Defending the Streaming Sports Model: You’re Just Not Getting it Yet

I originally wrote this post on BigSoccer discussing the benefits of the NASL streaming model in response to complaints that the NASL needs a large cable contract like MLS. With Zac Wassink (no great critic of MLS) pointing out new dismal numbers and trying to figure out where MLS will succeed in a major market, my initial analysis unfortunately should be heeded by MLS fans in the long run as well, since in some cases the number of viewers nationwide is less than 50% higher than the total number of people in the stadium. The future of TV is here, and consider the reader warned.

I am including a lot of links in this post so people don’t think these are unfounded claims that I am making up to defend the NASL streaming model. I don’t have to defend it. It’s a smart, if as yet not fully developed model.

The reality is the league shouldn’t waste too much time on efforts to set up TV packages. For all of MLS’ negotations and channel switches they haven’t had higher than 1% of total TV viewership for MLS cup in 11 years. See here. Their visibility on what is clearly their flagship now, NBC Sports Network, approaches 115,000 viewers nationwide on average. (EDIT: See note above. It’s now as low as less than half that.)

Simply put, it’s more likely that more people have watched All My Children premiere this week on Hulu than MLS Cup on cable and a now-Internet soap opera could probably overtake their regular games on a daily basis.

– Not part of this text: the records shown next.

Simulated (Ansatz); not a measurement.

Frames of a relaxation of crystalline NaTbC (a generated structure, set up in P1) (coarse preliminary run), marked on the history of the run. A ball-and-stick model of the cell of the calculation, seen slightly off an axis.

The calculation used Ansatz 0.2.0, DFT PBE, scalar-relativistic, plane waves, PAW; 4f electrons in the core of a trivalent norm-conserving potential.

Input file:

But this isn’t even the biggest problem with making old TV a priority. The biggest problem is that thanks to companies like Aereo and low-cost boxes like Roku or Apple TV, at least two networks and Time Warner cable may actually dump their current business model in favor of streaming pay services. Don’t believe it? See here and here. Between Apple TV and Roku alone, we are talking about 20 million people. And that last news story was yesterday, so these aren’t ideas that came from 2009 “theorizing about the future”. They are changes to the business models that we will see companies rapidly adopt because….

If you add to the above the fact that cable subscriptions are at an unprecedented low, then fighting to negotiate your way to ESPN– when you could well create an online channel and undercut them, and achieve similar if not more profitable results– is a waste of time. Proof of the cable fail is right here. If TWC’s plans go through, then cable programming will be competing within an existing online television ecosystem. There is simply no need to go through their old model when you could circumvent it altogether.

You think with 12 teams, the World Cup, and the Cosmos you can’t get thousands of people watching a streaming game in 2014 if they can put it on the TV? (Because they can: the boxes are already bought.) The league is in the enviable position of being the first professional league in the US to have full coverage online. And guess what else that means– it means blackout restrictions are not only under their control, they can be completely ignored!

By making the priority streaming availability, there are so many other avenues the league can explore, and frankly, should take advantage of. And I’m confident they will eventually. Since NASL games operate on the UStream platform, my $50 Roku box allows me to watch the games on my TV at full screen, full volume, and no worse definition than when I had cable.

NASL is therefore, and I admit perhaps totally accidentally due to way they returned to the soccer landscape, already ahead. Don’t be surprised when your cable company offers you a Roku box in lieu of a cable box before long– and you can watch NASL just fine at no extra charge.

Late edit: By the way, local channels still work well in such a model. There are multiple services which allow the use of local channels on a streaming box… or there’s always an antenna.